Halo Studios continues to prepare Halo: Campaign Evolved for release, but new demonstrations of the game have raised questions about its technical state. Previously, part of the community was skeptical about the developers' decision to abandon their proprietary Slipspace Engine in favor of Unreal Engine 5, and fresh tests show that these fears may not have been unfounded.
In a new preview, blogger Jackfrags demonstrated a build of the game running on a system with an AMD Ryzen 9 9950X3D processor and an NVIDIA RTX 5090 graphics card — the most powerful consumer GPU on the market. At 1440p resolution, maximum graphics settings, and using DLAA technology without upscaling, performance mostly stayed at 90–100 frames per second. Only in enclosed spaces did the frame rate rise to 120 fps, which many players consider an unexpectedly low result for such a configuration.

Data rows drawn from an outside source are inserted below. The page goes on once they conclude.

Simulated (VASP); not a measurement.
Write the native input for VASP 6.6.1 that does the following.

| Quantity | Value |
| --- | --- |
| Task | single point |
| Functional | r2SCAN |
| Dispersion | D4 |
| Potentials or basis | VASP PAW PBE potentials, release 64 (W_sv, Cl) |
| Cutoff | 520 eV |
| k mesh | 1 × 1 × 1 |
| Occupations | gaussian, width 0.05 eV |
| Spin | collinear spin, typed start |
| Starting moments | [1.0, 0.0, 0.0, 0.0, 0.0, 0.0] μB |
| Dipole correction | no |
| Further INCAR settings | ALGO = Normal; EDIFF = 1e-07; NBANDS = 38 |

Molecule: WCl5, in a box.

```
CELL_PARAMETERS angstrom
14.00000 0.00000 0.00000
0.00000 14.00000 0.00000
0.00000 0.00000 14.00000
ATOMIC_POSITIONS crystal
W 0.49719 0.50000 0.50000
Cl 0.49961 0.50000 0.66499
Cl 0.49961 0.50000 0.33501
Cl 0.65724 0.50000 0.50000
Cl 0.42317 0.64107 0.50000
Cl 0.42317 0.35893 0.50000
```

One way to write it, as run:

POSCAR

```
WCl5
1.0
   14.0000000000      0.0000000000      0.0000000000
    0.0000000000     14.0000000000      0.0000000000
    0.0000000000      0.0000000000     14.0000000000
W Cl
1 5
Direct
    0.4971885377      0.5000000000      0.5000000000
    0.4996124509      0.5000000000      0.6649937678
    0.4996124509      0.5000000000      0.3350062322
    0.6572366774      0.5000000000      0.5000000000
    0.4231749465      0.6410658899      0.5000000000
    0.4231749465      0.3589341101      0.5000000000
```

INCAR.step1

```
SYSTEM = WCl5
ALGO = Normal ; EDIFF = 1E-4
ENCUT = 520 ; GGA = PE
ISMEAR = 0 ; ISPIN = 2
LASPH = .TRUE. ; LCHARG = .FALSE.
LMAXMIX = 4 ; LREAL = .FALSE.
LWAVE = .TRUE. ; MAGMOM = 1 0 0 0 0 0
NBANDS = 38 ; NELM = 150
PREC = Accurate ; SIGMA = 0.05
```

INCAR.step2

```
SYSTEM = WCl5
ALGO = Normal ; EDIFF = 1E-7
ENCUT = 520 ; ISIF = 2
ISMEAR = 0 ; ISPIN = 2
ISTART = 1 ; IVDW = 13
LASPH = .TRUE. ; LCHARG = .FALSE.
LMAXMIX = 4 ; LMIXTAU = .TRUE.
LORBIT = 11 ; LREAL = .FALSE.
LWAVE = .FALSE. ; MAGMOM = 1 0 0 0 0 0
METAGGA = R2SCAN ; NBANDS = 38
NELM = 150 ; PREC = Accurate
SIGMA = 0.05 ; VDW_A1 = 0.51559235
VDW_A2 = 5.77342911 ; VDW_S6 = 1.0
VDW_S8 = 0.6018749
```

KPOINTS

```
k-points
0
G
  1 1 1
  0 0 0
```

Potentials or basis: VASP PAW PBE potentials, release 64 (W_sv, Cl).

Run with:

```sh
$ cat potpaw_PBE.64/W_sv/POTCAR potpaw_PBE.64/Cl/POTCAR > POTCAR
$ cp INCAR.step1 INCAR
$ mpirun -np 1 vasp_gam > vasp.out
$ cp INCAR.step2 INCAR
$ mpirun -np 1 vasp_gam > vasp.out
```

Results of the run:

The data obtained also provides a new perspective on the game's official system requirements. For 4K at 60 fps on ultra settings, the developers recommend an RTX 4080-level graphics card and 32 GB of RAM. However, testing results indicate that to achieve such performance, users will likely have to actively use image scaling technologies such as DLSS, AMD FSR, or Intel XeSS. Owners of less powerful systems will most likely need to further reduce graphics settings and resort to frame generation.